Liang Feng (right) and Tianwei Wu demonstrate some of the apparatus used to develop the light-powered chip [Image: Sylvia Zhang/University of Pennsylvania]
Researchers at the University of Pennsylvania, USA, have developed what they believe to be the first photonic chip that can be programmed to deliver the nonlinear functionality that enables deep neural networks to tackle complex learning tasks (Nat. Photonics, doi: 10.1038/s41566-025-01660-x). The team showed that nonlinear networks configured on the device can outperform those with only linear connections, while the all-optical architecture processes information more quickly and consumes less energy than electronic chips.
A nonlinear response
Previous work has demonstrated optical chips that can be programmed to perform linear calculations, but in this new study the Penn team has engineered a reconfigurable platform that manipulates light to generate a nonlinear response. “This is a true proof-of-concept for a field-programmable photonic computer,” says team leader Liang Feng. “It’s a step toward a future where we can train AI at the speed of light.”
The nonlinear functionality is achieved by controlling the behavior of charge carriers within a light-sensitive semiconductor, in this case InGaAsP. When a signal beam carrying the input data passes through a thin layer of the material, a second pump beam is used to manipulate both the carrier dynamics and the spatial distribution of excited carriers within the film. Changing the shape and intensity of the pump beam alters the nonlinear interactions between the signal light and the semiconductor, allowing the signal beam to be reshaped into a wide range of polynomial functions.
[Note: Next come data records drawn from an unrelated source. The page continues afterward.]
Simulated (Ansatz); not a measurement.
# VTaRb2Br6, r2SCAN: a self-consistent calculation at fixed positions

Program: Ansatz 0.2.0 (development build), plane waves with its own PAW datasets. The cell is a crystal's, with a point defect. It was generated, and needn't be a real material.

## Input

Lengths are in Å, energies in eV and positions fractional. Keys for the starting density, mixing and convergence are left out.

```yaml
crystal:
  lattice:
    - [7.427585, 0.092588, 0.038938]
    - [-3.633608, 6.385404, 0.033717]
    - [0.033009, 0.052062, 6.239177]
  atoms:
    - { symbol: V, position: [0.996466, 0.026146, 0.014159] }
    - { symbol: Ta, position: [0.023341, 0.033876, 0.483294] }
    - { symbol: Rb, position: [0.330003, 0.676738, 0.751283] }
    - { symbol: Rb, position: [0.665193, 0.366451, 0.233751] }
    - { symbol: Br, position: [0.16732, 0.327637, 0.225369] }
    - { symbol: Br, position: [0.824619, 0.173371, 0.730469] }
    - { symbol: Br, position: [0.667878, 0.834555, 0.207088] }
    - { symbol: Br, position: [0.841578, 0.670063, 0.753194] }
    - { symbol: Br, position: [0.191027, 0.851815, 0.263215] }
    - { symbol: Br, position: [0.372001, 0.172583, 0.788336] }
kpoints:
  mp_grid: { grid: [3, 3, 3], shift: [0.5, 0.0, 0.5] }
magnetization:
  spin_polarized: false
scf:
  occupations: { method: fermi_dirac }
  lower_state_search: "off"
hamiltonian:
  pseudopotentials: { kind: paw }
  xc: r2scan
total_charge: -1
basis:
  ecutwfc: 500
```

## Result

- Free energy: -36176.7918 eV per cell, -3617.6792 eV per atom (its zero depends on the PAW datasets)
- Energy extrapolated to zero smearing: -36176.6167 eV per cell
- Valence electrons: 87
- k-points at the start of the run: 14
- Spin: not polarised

When trained with a standard dataset describing 150 different iris flowers, a polynomial network ... could identify the specific species with an accuracy of almost 96%, compared with 86% for an equivalent linear network.
In particular, patterning the pump beam into areas of low and high intensity causes the signal power to oscillate along the propagation direction, which produces the high-order polynomials that are desirable for data-intensive applications. The form of the polynomial can also be reconfigured in real time by changing the beam pattern, while more complex nonlinear functions can be realized by combining multiple polynomials together.
Testing with iris flowers
To test their photonic processor, the researchers configured nonlinear optical networks that use these polynomial functions to connect multiple input and output nodes. When trained with a standard dataset describing 150 different iris flowers, a polynomial network composed of four input nodes and three outputs could identify the specific species with an accuracy of almost 96%, compared with 86% for an equivalent linear network. A larger network that was trained to recognize four distinct voice commands also identified the correct word in 92% of cases.
While this particular study focused on polynomial functions that are widely used in machine learning, the team believes that its approach could be extended to other nonlinear operations such as exponential or inverse functions. Combining the photonic processor with optical multiplexing technologies could also yield parallel processing architectures that would support more powerful learning models while also improving the energy efficiency.